Berzelius, Jöns Jakob (1819), Essai sur la théorie des proportions chimiques et sur l' influence chimique de l' électricité ECHO

Part of WO4. Sent with DESpecs version 1.1.2.

Sent: ok/date. Returned: ok/date/ raw text, unknown characters

1. First Analysis

Difficulties

  • unproblematic

Special Instructions

  • none

2. Questions From Formax

Q1 (email, 2008-12-15): Please see the attachment of 0215.jpg (488,050 bytes) of the book Berzelius_1819. Could you give us some advice on how to mark the two or three dots upon the characters which is in the red circle?

A (email, 2008-12-15): (Special instructions sent by accident. Another email: Please ignore the earlier email.)

Q2 (email, 2008-12-16): According to your email about "Data conversion work order IV: please IGNORE my earlier e-mail", did you mean that we should ignore the following answers?

Moreover, we have marked the number superscript as <^>2</^>, <^>3</^>, and so on. It is acceptable?

A (email, 2008-12-16): The Special Instructions for the table in Berzelius (1819) have now been confirmed. Please see below. (SIs re-sent unchanged.)

Final Instructions

(See also attachments below.)

Please use the following Special Instruction for the "Formules." column in this table:

Small letters always belong to the preceding capital letter, i.e. "Pb", "St", "As". 
Please mark the number of dots above an element like this: \1., \2., \3. and so on. 
For a single dot, you can also use \. instead of \1. 
In addition, use ^2, ^3, ^4 and so on for superscript.

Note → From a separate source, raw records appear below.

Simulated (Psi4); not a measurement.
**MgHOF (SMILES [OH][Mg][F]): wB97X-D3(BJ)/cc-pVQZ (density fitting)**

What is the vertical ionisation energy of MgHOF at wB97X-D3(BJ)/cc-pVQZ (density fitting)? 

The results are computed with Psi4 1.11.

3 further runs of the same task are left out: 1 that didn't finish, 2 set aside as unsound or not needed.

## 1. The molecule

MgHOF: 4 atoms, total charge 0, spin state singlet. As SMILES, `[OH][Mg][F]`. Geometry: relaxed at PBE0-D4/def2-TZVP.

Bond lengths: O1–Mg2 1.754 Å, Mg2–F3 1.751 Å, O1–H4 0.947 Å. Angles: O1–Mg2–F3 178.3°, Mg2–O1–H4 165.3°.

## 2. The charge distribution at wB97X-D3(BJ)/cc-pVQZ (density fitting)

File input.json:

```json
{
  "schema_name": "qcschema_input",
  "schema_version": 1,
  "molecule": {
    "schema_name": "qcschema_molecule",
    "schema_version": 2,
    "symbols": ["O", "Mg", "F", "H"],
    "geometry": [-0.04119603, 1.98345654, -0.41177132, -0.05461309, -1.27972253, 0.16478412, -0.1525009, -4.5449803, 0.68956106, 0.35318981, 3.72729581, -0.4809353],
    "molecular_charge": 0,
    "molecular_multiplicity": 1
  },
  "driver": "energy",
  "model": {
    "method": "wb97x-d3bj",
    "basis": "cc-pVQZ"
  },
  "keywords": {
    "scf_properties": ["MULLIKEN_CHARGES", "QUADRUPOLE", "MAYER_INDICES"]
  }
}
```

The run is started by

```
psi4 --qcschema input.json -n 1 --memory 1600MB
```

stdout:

Examples from p.0215 (only the text of the first two columns is typed):

<sc>ETAS</sc> plumbicus. # \2.Pb <ol>A</ol>^2
cum aquâ.. # \2.Pb <ol>A</ol>^2 + 6 Aq.
triplumbicus.. # \2.Pb^3 <ol>A</ol>^2
...
stannicus... # \4.St <ol>A</ol>^4
...
<sc>CIDUM</sc> aceticum. # H^6 C^4 O^3 = <ol>A</ol>
...
arsenicicum.. # As + 5 O = \5.As
# \5.As^2

Please note:
In the "stannicus" row, it is not "\2.S\2.t", but "\4.St" because the small "t" belongs to the capital "S".
In the "arsenicicum", it is not "A s", but "As", and it is not "50", but "5 O".

3. Analysis of the Result

Findings

The result looks like this:

<gap>ETAS plumbicus. # \2.Pb <ol>A</ol> # 2 # 4071.2 # 68.50 # 31.50
cum aquâ.. # \2.Pb <ol>A</ol> # 2 + 6 Aq. # 4750.8 # 58.71 # 26.99 # 14.30
triplumbicus.. # \2.Pb # 3 <ol>A</ol> # 2 # 9649.2 # 86.71 # 13.29
...
stannicus... # \2.S\2.t <ol>A</ol> # 4 # 4435.1 # 42.18 # 57.82
...
<gap>CIDUM aceticum. # H # 6 C # 4 O # 3 = <ol>A</ol> # 641.12 # C = 47.00 # O = 46.79 # H = 6.21
...
arsenicicum.. # As +5 O = \5.As # 1440.77 # 65.30 # 34.70
# \5.As # 2 # 2881.54
  • <gap> makes sense
  • <sc> is missing, but later on they do recognize small caps. It seems that they recognize it when there are in fact capital letters in different sizes (as in S<sc>ULPHIS</sc> on p.306), but not when the larger capital letter is missing.
  • ^2 consistently becomes # 2, which makes no sense and is in fact counter-productive; # is the symbol for another column in the table. The special instructions introduced a new way of marking superscript. Was the rule too complicated? Not really. (Compare this with Greek text: There are initially many mistakes, and only after some time the error rate decreases. Does it mean that special instructions should be used only where they cannot be avoided?)
  • They have ignored the rule that \2.S\2.t should become \4.St. One could argue that it doesn't make sense to make them think in chemical terms, and it can easily be corrected via some post-processing.
  • They have typed the page number ( 3 ) simply as 3, and so on.

Recommendation

They should re-do the table, at least the ^2 part.